Patrice Taddonio
Senior Digital Writer
As a senior digital writer at FRONTLINE, Patrice writes news stories for the series' website that add context to breaking developments by drawing on FRONTLINE's documentaries in timely, compelling ways. She also interprets key moments from upcoming documentaries as digital stories, breaking them out in advance of broadcast. A member of the team that won FRONTLINE’s 2021 Webby Award in the Websites & Mobile Sites: News & Politics category, she's obsessed with developing FRONTLINE's rich digital archive of in-depth journalism as a living resource.
Patrice has written about everything from crackdowns on dissent in Russia, Hong Kong and Iran, to civilian deaths in the U.S.-led war in Afghanistan, to the fossil fuel industry’s decades-long campaign to defeat climate action, to how the U.S. Supreme Court’s conservative majority came to be. Her stories have been cited in a Congressional report, amicus briefs to the U.S. Supreme Court, in multiple books, and by organizations including the Economic Policy Institute, the U.S. Naval Institute and the Center on Immigration and Child Welfare. In 2015, a piece she wrote on the CIA’s destruction of interrogation tapes became what’s believed to be the first FRONTLINE story to reach #1 on Reddit’s homepage.

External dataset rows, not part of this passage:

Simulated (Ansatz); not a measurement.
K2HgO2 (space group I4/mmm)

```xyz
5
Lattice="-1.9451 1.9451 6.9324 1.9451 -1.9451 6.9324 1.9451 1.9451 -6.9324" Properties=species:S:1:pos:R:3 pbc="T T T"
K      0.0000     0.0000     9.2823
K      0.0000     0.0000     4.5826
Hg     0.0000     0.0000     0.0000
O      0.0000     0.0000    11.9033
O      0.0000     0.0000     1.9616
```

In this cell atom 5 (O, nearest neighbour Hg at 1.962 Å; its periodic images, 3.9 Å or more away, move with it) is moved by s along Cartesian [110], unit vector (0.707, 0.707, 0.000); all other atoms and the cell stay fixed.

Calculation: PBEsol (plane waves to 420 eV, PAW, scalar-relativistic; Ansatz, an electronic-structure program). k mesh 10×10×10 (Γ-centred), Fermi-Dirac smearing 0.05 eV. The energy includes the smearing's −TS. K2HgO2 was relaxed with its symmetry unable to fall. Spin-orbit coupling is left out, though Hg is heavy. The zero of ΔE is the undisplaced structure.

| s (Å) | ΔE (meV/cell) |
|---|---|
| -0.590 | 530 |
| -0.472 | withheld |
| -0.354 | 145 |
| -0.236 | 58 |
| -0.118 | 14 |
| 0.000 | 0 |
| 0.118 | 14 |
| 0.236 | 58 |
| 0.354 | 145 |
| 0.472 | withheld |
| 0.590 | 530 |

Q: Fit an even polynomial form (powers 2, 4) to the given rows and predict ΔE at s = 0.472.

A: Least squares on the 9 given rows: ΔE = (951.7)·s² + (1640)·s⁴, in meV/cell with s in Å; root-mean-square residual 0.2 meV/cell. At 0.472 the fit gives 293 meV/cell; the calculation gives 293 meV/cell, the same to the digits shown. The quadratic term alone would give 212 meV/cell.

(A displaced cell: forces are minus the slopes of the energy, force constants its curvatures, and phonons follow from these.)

Through her writing, Patrice helps powerful investigative storytelling get seen, heard and read. She serves as FRONTLINE's lead newsletter editor and writer and helps to edit and oversee FRONTLINE's social media content.
Patrice is a graduate of Tufts University, where she served as editor-in-chief of Tufts' independent, student-run newspaper, The Tufts Daily; interned with the Associated Press; and wrote magazine-style features as a member of the school's then-fledgling web team. She graduated summa cum laude and was inducted into the Phi Beta Kappa honor society. Her senior project, an exploration of the Judith Miller saga and the uses and perils of anonymous sourcing in journalism, won 2006’s Best Project in Print Journalism Award from Tufts’ Communications & Media Studies Department. She also attended Columbia Journalism School's Publishing Course.
Before joining FRONTLINE in 2013, Patrice spent four years as the first-ever communications staffer at The Albert Schweitzer Fellowship, a leadership development and community service nonprofit focused on eliminating health disparities. She served as the organization's website editor, launched and wrote its blog, ran its social media platforms, and developed trainings for its fellows on how to communicate effectively about complex topics. Patrice also spent several years working in book publishing at Houghton Mifflin Harcourt, where she specialized in promoting narrative nonfiction.